In the race to hit climate targets, a stark warning comes from those on the frontline: don’t leave families behind.
Over the last few months, more than 500 pressure cookers have been delivered to homes in the central belt. Not as a gimmick, but to address a very real need.
“It began last autumn,” says Frazer Scott from Energy Action Scotland. “Reports were coming in that more and more families were asking local food banks for cold packs.”
Cold packs mean food that can be eaten without the need of heat, with the demand suggesting people were finding their budgets so tightly squeezed, they could no longer afford to turn on the oven.
Lower-energy pressure cookers were a quick way to stick a plaster on far too deep a wound.
It’s a big problem for government which, at the same time as tackling fuel poverty, wants to achieve climate targets of getting Scotland’s homes off gas and onto climate-friendly energy.
Heating: ‘I worry people will get left behind’
The Skopa family from Ruchazie in Glasgow are trying out pressure cookers from their local housing association.
“It’s very upsetting that families are struggling and this is an idea that could help,” says 15-year-old Aleksandra Skopa.
“I also like how food banks are helping people and I think they could maybe put recipes in with the food packs to help people use the pressure cookers.
“I would like to see more electric cars in the future, but at the same time not many people can afford it. I think what they’re [the government] are doing so far is okay but they just need to push a bit more.”

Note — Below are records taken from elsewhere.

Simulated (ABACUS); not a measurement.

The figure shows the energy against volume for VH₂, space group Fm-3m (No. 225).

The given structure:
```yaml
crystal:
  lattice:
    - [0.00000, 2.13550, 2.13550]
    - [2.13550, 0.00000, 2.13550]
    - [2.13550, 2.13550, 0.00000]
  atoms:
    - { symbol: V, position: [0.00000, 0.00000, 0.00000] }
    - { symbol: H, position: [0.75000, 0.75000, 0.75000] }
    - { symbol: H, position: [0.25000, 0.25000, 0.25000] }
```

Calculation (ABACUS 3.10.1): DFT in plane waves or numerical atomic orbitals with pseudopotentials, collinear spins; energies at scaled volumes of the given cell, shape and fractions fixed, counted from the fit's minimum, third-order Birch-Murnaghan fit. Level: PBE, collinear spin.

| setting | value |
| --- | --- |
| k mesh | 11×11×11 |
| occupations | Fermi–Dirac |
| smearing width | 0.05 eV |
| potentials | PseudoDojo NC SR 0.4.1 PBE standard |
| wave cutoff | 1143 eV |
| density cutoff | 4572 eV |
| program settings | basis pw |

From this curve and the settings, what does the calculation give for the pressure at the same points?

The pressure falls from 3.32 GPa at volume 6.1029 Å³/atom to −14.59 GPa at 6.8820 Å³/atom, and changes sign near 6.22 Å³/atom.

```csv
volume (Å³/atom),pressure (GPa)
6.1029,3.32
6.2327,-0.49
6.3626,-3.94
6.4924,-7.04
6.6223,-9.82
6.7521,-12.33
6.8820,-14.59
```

‘I was sitting there with two jerseys, a dressing gown and gloves’
For pensioners like Robert Leslie environmental groups such as South Seeds in Glasgow have been a lifeline. He got hit by a large bill after his energy company miscalculated his readings.
“I was left with almost two years of underestimated bills for £1200 which I couldn’t afford on my pension,” he says.
“They said I could pay instalments but it was so high it would have left me eating peanuts and porridge every month. I went into South Seeds and they managed to reduce it for me and moved me to a green energy company instead, which is much cheaper. They did a magnificent job, it was like a huge hump was taken off my back.
“There are planned increases in energy bills ahead, which is quite shocking given Scotland in renewables is generating something like 98 per cent of its own electricity. It should be cheaper but it’s not and no-one seems to care.
“Until I got this sorted out I was sitting there at night with two jerseys on and a dressing gown and gloves.”
‘At the end of the day it means diddly squat to those on the ground’
Glasgow South East Foodbank launched a fuel bank five years ago to help people heat and light their homes.
“It’s great to hear what the politicians want to say, all their big nice fancy words, but at the end of the day it means diddly squat to those on the ground,” says Audrey Flanagan.
“You need to ensure there is decent housing, you need to ensure people have enough money to feed themselves, they can heat their homes and their kids are safe and going to school properly.
“You need to ensure jobs. If we don’t have any of that, then I’m sorry, a greener society means nothing because there will be none of us left to be green the way we’re going.”
Frazer from Energy Action Scotland shares the concern of the food banks.
“Right now, 600,000 households in Scotland live in cold and damp homes and it isn’t fair that more than 25 per cent of all Scottish households have to make choices every single day between heating or eating,” he says.
“It is an absolute disgrace that in the 21st century in Scotland we still have this situation.
“I do worry that people will get left behind as we strive to meet those incredible important climate-change targets. I do worry that we will not take people with us unless we prioritise those in need first.
“Don’t leave them behind. Six people die every day in winter in Scotland from fuel poverty. It takes a terrible toll.
“We need to improve the efficiency of all our homes in Scotland and increase the rate at which we do this.
“More has to be done for households with all-electric homes. They on average pay £600 more than a house in Scotland which has gas and electricity to live a similar life.
“We need to get a balance of benefits and support in place to help lift them out of fuel poverty.”
Oil and gas: ‘Morale is quite low’
In the North Sea, a parallel story. As climate targets are set, what does that mean for those who work in an industry that directly conflicts with them?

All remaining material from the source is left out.